I am trying to enable a multi cluster CockroachDB spawning 3 k8s clusters connected with Cilium Cluster Mesh. The idea of having a multi cluster CockroachDB is described on cockroachlabs.com - 1, 2. Given the fact that the article calls for a change in CoreDNS ConfigMap, instead of using Cilium global-services feels suboptimal.
Therefore the question arises, how to enable a multi cluster CockroachDB in a Cilium Cluster Mesh environment, using Cilium global services instead of hacking CoreDNS ConfigMap ?
With CockroachDB installed via helm, it deploys a StatefulSet with a carefully crafted --join
parameter. It contains FQDNs of CockroachDB pods that are to join the cluster.
The pod FQDNs come from service.discover that is created with clusterIP: None
and
(...) only exists to create DNS entries for each pod in the StatefulSet such that they can resolve each other's IP addresses.
The discovery service automatically registers DNS entries for all pods within the StatefulSet, so that they can be easily referenced
Can a similar discovery service or alternative be created for a StatefulSet running on a remote cluster ? So that with cluster mesh enabled, pods J,K,L in cluster Β could be reached from pods X,Y,Z in cluster Α by their FQDN ?
As suggested in create-service-per-pod-in-statefulset, one could create services like
{{- range $i, $_ := until 3 -}}
---
apiVersion: v1
kind: Service
metadata:
annotations:
service.alpha.kubernetes.io/tolerate-unready-endpoints: "true"

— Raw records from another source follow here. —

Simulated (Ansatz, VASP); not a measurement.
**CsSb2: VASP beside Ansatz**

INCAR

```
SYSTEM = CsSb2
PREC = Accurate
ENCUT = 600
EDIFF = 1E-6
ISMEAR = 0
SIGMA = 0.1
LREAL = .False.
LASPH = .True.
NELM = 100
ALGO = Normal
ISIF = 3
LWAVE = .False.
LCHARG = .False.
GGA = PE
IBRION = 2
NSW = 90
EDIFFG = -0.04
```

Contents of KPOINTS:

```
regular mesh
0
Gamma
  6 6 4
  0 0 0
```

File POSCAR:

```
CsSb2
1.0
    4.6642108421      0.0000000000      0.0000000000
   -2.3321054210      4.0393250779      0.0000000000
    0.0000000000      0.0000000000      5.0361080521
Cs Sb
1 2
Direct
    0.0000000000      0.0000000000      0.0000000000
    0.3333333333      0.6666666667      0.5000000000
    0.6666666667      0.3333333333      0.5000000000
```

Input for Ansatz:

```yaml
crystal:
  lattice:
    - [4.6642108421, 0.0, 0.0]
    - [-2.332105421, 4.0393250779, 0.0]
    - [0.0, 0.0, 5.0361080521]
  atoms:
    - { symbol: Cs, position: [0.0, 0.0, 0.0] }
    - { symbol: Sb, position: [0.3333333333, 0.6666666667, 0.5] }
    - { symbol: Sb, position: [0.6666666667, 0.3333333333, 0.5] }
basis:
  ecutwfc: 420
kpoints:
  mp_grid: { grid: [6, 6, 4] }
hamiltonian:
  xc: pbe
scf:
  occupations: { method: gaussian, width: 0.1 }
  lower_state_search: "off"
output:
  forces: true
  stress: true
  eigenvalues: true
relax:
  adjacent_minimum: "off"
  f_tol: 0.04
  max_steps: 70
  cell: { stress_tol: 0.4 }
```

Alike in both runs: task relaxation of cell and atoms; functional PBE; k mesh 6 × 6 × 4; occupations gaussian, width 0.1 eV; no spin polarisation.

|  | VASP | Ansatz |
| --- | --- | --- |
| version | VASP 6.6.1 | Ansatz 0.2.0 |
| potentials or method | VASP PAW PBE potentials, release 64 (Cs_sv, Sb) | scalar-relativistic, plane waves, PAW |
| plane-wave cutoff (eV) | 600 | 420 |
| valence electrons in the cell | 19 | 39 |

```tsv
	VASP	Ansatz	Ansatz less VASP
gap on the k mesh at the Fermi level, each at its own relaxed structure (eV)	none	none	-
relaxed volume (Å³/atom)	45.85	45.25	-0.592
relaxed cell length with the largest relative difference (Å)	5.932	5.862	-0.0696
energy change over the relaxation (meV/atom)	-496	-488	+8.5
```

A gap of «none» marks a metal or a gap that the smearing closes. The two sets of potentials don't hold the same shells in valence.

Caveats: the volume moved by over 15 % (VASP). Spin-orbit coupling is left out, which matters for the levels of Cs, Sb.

io.cilium/global-service: 'true'
service.cilium.io/affinity: "remote"
labels:
app.kubernetes.io/component: cockroachdb
app.kubernetes.io/instance: dbs
app.kubernetes.io/name: cockroachdb
name: dbs-cockroachdb-remote-{{ $i }}
namespace: dbs
spec:
ports:
- name: grpc
port: 26257
protocol: TCP
targetPort: grpc
- name: http
port: 8080
protocol: TCP
targetPort: http
selector:
app.kubernetes.io/component: cockroachdb
app.kubernetes.io/instance: dbs
app.kubernetes.io/name: cockroachdb
statefulset.kubernetes.io/pod-name: cockroachdb-{{ $i }}
type: ClusterIP
clusterIP: None
publishNotReadyAddresses: true
---
kind: Service
apiVersion: v1
metadata:
name: dbs-cockroachdb-public-remote-{{ $i }}
namespace: dbs
labels:
app.kubernetes.io/component: cockroachdb
app.kubernetes.io/instance: dbs
app.kubernetes.io/name: cockroachdb
annotations:
io.cilium/global-service: 'true'
service.cilium.io/affinity: "remote"
spec:
ports:
- name: grpc
port: 26257
protocol: TCP
targetPort: grpc
- name: http
port: 8080
protocol: TCP
targetPort: http
selector:
app.kubernetes.io/component: cockroachdb
app.kubernetes.io/instance: dbs
app.kubernetes.io/name: cockroachdb
{{- end -}}
So that they resemble the original service.discovery and service.public
However, despite the presence of cilium annotations
io.cilium/global-service: 'true'
service.cilium.io/affinity: "remote"
services look bound to the local k8s cluster, resulting in CockroachDB consisting of 3 instead of 6 nodes. (3 in cluster A + 3 in cluster B)
It does not matter how which service (dbs-cockroachdb-public-remote-X
, or dbs-cockroachdb-remote-X
) I use in my --join
command overwrite
join:
- dbs-cockroachdb-0.dbs-cockroachdb.dbs:26257
- dbs-cockroachdb-1.dbs-cockroachdb.dbs:26257
- dbs-cockroachdb-2.dbs-cockroachdb.dbs:26257
- dbs-cockroachdb-public-remote-0.dbs:26257
- dbs-cockroachdb-public-remote-1.dbs:26257
- dbs-cockroachdb-public-remote-2.dbs:26257
The result is the same, 3 nodes instead of 6.
Any ideas?
Apparently due to 7070, patching CoreDNS ConfigMap is the most reasonable thing we can do. In the comments of that bug, an article is mentioned, that provides additional context.
My twist to this story is that I updated the config map with kubernetes plugin config:
apiVersion: v1
data:
Corefile: |-
saturn.local {
log
errors
kubernetes saturn.local {
endpoint https://[ENDPOINT]
kubeconfig [PATH_TO_KUBECONFIG]
}
}
rhea.local {
...
So that I could resolve other names as well.
In my setup, each cluster has its own domain.local
. PATH_TO_KUBECONFIG
is a plane kubeconfig file. Generic secret has to be created in kube-system
namespace and the secret volume has to be mounted under coredns deployment.